Despite the differences in signal between fluorescence applications, this signal is still magnitudes below brightfield imaging. While fluorescent applications (live or fixed) rely on the detection of light emitted from the sample (in response to excitation light), this emitted signal is typically many times weaker than the excitation signal. In addition, the signal is limited to marked areas on the sample, meaning the majority of the image is black and the sample is white. With brightfield, samples are directly illuminated by light from a bright lamp being transmitted through the sample, with areas absorbing light. This results in an image where the sample is dark but the background is white, and the direct illumination means that signal is many times higher.
For brightfield applications, higher bit depths (16 bit) are a must due to the signal intensity. However, the same is not true of fluorescent applications, which often feature far lower signal levels and are typically not suited to higher bit depths such as 16 bit. For the majority of fluorescence imaging, 12 or 8 bit is optimal, which has the added benefit of increasing the image speed and decreasing the file size. A comparison of the signal intensities between fluorescence and brightfield can be seen in Fig.5.

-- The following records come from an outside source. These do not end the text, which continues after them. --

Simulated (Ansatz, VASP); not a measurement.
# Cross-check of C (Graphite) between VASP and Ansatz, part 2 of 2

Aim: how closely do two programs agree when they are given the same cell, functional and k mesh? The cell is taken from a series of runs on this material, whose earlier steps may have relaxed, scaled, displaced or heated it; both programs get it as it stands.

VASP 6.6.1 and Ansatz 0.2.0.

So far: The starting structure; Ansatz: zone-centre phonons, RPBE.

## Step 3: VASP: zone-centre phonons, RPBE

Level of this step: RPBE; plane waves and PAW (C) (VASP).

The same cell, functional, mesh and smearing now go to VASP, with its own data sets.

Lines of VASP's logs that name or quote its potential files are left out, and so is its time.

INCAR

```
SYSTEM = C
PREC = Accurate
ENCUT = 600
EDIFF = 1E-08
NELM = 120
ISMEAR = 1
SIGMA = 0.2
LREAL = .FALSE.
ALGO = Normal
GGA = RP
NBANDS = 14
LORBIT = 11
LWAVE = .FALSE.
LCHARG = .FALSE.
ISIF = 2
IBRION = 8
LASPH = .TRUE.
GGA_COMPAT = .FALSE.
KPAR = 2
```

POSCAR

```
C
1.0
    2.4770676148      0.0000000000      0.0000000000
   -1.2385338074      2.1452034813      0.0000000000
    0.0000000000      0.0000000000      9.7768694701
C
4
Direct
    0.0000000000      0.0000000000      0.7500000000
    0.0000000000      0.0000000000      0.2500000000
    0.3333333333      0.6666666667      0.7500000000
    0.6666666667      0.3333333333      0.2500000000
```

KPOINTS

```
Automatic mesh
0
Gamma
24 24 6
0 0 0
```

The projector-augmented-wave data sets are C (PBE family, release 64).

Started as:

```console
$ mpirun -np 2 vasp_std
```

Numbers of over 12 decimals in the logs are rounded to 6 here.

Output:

With fluorescent applications, the data should be matched to bit depth. The lower signal levels are better suited to 8 or 12 bit, by imaging low signals at 16 bit you are limiting imaging speed and unnecessarily increasing file size. Have a look at your application and signal level, and determine which bit depth is best for your imaging.
Bit depth is an important factor involved when imaging with scientific cameras. By changing how the signal is presented, imaging can be done more efficiently: lower bit depths allow for greater imaging speed, smaller file sizes, and more efficient data transfer, with no downsides. With fluorescent imaging delivering typically low signal levels, see how your imaging systems could adapt to lower bit depths.